I'm dealing with a simple issue in a complex system. I've simplified my code base into a ~50 line program here or here (git clone and cargo run it!):
use std::time::Duration;
use tokio::time::timeout;
use tokio::time::sleep;
use rand::random;
async fn manage_lag(data:String) {
// Example function that handles sending data to a webserver
// A similar function is called after hard_process in the async function, but it
dbg!(data);
}
async fn hard_process(data:String) {
// Function that randomly waits 1-5 seconds to simulate issues I'm dealing with.
sleep(Duration::from_secs(random::<u64>() % 5)).await;
println!("{}",data);
println!("Wow that was cool.");
}
#[tokio::main]
async fn main() {
let lots_of_data = vec!["business".to_string(),"numbers1".to_string(),"numbers2".to_string(),"numbers3".to_string(),"is this working?".to_string()];
let mut jobs = Vec::new();
for d in lots_of_data {
let a_data = d.clone();
let new_job = tokio::spawn(async move {
hard_process(a_data);
// This data ends up getting sent via HTTP
// If it takes too long, it never gets sent to this HTTP server (I need it to
// eventually)
});
}
for j in jobs {
match timeout(Duration::from_secs(3), j).await {
Ok(_) => (),
Err(e) => {
println!("Whoa, a job took too long!");
manage_lag(data); // Getting this data here is the issue!!! I need to send the
// data, but I'm not sure how to get it there.
},
}
}
}
TL;DR I need to get data from the given thread that fails for error logging purposes. I was told mutex and arc types would do this, but after 2 hours trying to implement it, I kept failing. I guess I don't fully understand how threads work.

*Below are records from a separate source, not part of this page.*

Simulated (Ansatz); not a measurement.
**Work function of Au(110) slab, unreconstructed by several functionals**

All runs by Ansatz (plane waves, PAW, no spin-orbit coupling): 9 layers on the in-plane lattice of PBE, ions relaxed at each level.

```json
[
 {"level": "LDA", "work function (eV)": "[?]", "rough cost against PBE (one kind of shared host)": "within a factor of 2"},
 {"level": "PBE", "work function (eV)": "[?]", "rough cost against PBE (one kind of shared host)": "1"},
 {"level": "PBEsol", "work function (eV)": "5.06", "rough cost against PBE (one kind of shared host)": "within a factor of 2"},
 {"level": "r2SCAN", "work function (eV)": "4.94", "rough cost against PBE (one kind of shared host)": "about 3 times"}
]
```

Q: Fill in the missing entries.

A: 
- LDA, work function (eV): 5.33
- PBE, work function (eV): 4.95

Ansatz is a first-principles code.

Any recommendations on solving this will be greatly appreciated!
you are never actually collecting the job handles in the jobs Vec. (This is one of the reasons why it's better to use iterators and collect() rather than pushing/inserting in a loop.)
you are never awaiting several async functions.
After fixing these problems, the solution to your original question is easy (since you are cloning each piece of data anyway): just collect into a vec of (job, data) pairs, and iterate over those. Fixed playground.
It's a little hard to say what the best option is without more context, but you can definitely just use an Arc if you want to log what request data has taken too long.
It's important to note that a timeout firing doesn't necessarily mean the remote HTTP server you sent a request to didn't handle the request though.
use rand::random;
use std::sync::Arc;
use std::time::Duration;
use tokio::time::sleep;
use tokio::time::timeout;
async fn manage_lag(data: &str) {
dbg!(data);
}
async fn hard_process(data: Arc<String>) {
sleep(Duration::from_secs(random::<u64>() % 5)).await;
println!("{}", data);
println!("Wow that was cool.");
}
#[tokio::main]
async fn main() {
let lots_of_data = vec![
"business".to_string(),
"numbers1".to_string(),
"numbers2".to_string(),
"numbers3".to_string(),
"is this working?".to_string(),
]
.into_iter()
// Mapping the data into an `Arc<String>` so we don't have to clone a whole string
.map(|s| Arc::new(s));
let jobs: Vec<_> = lots_of_data
.map(|d| {
let a_data = d.clone();
let new_job = tokio::spawn(async move {
hard_process(a_data).await;
});
// Map the input data to include the job, and return the data as well.
(new_job, d)
})
.collect();
for (j, data) in jobs {
match timeout(Duration::from_secs(3), j).await {
Ok(_) => (),
Err(e) => {
// The request could have succeeded and timed out only on sending a response back.
// So be careful what assumptions you make here
println!("Whoa, a job took too long!");
manage_lag(&data).await;
}
}
}
}
Also worth noting: The way you wrote your timeouts will inevitably mean that later jobs have much longer apparent timeouts than 3 seconds since you await each timeout future in the loop. If you want the timeouts to apply to each job at the point it was started, you need to use something like FuturesUnordered to make sure the timeout futures are all polled immediately after they're created.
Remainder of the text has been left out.